I often hear their sweet song as I sit surrounded by the small daisy-like blossoms of feverfew and the bright red of opening poppies. I sit with the hood of my brown sweatshirt over my head to protect it from the sun, and today a wren landed there––on top of my head. It rested there for just thirty or forty seconds. I wasn’t absolutely sure it was a bird at first. I felt something land, and then, when it pushed off into flight, I felt the gentle, wise power of its feet against the hard, earthiness of my head, and I knew for sure. I felt so alive, grateful, and connected as the mind and body continued to rest on the stone.

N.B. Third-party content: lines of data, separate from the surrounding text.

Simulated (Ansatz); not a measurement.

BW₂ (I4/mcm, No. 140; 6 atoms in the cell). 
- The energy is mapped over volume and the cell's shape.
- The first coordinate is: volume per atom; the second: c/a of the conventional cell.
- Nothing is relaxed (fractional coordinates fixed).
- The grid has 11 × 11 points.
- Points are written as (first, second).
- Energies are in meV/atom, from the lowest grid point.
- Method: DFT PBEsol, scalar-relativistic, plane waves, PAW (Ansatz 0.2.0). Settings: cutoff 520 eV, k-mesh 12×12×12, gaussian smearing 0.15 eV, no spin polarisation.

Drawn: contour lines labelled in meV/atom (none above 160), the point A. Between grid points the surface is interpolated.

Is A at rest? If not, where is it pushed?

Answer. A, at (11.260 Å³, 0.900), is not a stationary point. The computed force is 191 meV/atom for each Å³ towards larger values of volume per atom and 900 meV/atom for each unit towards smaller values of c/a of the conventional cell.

Dharma teacher Gil Fronsdal tells a story about his meeting Maha Ghosananda, who was one of the few Cambodian monks who survived the Khmer Rouge massacres. He was not slain only because he was out of the country in Thailand when the regime came to power. All Buddhist monks and nuns, along with hundreds of thousands of other people within the country, were killed, and the Buddhist temples were destroyed. For many years Maha Ghosananda lived in exile, traveling among the refugee camps teaching and comforting his displaced countrymen and women.
Gil met him in San Francisco many years later. The slaughter was over. Maha Ghosananda had been able to return to his homeland. He was the much-loved official leader of Buddhism in Cambodia and a highly respected senior monk worldwide. In a conversation with him, Gil learned that his then-current major project was planting trees in Cambodia––reforestation. When asked why he was doing that instead of spending more time teaching, he simply said, “The Buddha was born under a tree, practiced under trees, attained enlightenment under a tree, taught for forty-seven years under a tree, and finally, lay down and died between two trees. Trees are important.” Our direct contact with the natural world is important.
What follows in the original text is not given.